Nokia acquires Trolltech -- the biggest little company you've never heard of
In a move meant to bolster its software development prowess, Nokia just announced the acquisition Trolltech. Who's Trolltech? Well, its software can be found in some 10 million devices. In fact, Trolltech's Qt is used by such familiar applications as Skype, Google Earth, and Photoshop Elements while their Qtopia was spotted on a hacked Archos 5 series earlier this month. By acquiring Trolltech's software development frameworks and application platforms, Nokia hopes to help developers create Internet applications that work on PCs and across Nokia devices. Specifically, Nokia claims that the move will "further increase the competitiveness of S60 and Series 40." The deal also grandfathers Nokia into the LiMo Foundation and its attempt to bring open-source to your handset. Hear that Android? The $153 million offer must still be processed through regulatory channels and approved by shareholders -- all expected before June in out.

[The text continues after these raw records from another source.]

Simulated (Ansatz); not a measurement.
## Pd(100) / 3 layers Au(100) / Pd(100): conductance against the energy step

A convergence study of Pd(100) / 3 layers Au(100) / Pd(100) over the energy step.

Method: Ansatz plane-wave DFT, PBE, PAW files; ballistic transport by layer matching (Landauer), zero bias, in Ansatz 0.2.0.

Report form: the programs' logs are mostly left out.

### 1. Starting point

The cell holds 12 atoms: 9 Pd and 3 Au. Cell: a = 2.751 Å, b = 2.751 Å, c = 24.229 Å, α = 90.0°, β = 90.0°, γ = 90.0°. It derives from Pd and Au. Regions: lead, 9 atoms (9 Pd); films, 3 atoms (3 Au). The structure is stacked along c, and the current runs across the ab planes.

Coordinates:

This is in response to the fact that Nokia, despite being at 40% market share is in trouble. As I just blogged (see link below) The handset market is shifting almost entirely to a software market and symbian just doesnt cut it. I think, despite Nokia's seeming success, without radical action, Android, OS X, and even windows mobile will hurt them.
Blog link:
http://whydoeseverythingsuck.com/2008/01/end-of-feature-phone-market-shifting.html
I don't really like how you advertise your blog but I absolutely agree with the fact that Symbian is a pain in the ass to program.
LH,
Would you prefer that I paste the whole article here, or do you just think that the ideas are not worth sharing?
I am fairly new to blogging, but from all the people I have spoken to, and everything I have read, commenting on peoples blogs with links to more complete comments is the essence of blog conversation.
Nokia knows Symbian doesn't cut it. That's why they've been building up a Linux platform (Maemo) for the last few years.
This isn't a major shift for Nokia, it's adding to an already building tool set for them.
""The primary issue is they are not usable. The best proof of this is that in 6 months the iPhone has become the leading mobile browser."
You are talking about North America where Nokia has 4-5% market share....
I dont see any problems thought if there is problem it is no doubt OS that they need to work.
S60 3th edition sf2 seems really good and brings much needed eye candy and almost next to that will be released the first s60 touch(s60 5th edition and will support all apps of s60 3th edition)) that btw will be used in non touch devices too and by then i dont see any problems of Nokia holding it's control in smartphones.
OS X is amazing, but Apple aint going to make real portfolio of phones(at least 3-6 phones in a year)and so it wont be a threat for big players globally you need to remember that iphone made the impact in USA and Nokia dosent have anything exept one N series device that has American 3G and it's not selling in any carrier so OS X is eating Windows.
Android is totally a different story this will be a big player in future and who knows if Nokia jumps in, but it wont be easy as Nokia owns 49% of Symbian.
Symbian will stay number one in the future, but Android will eat some if it's market share and Windows keeps sucking. Smartphone market will be bigger by then too so i'm sure they(Android and Symbian) will do good.
You can go and say these things in European forum and you will see how stongly they feel about Symbian. Try example Mobile-Review. Symbian has(Nokia)enough of brand power to keep it number one for some time even if they produced shit that s60 almost is now, but the current s60 is also living it's last days new os that i talked above might be present already in the next and N and E series phones that are coming in 3GSM."
Here's hoping they don't tank KDE 4.0 application development by messing around with the licenses of Trolltech's QT SDK.
@hank
"Please note that gratuitous links to your site are viewed as spam and may result in removed comments."
On individual blogs you can do that, but on major ones like Engadget that are as much a news site as anything else, it's generally not a good idea.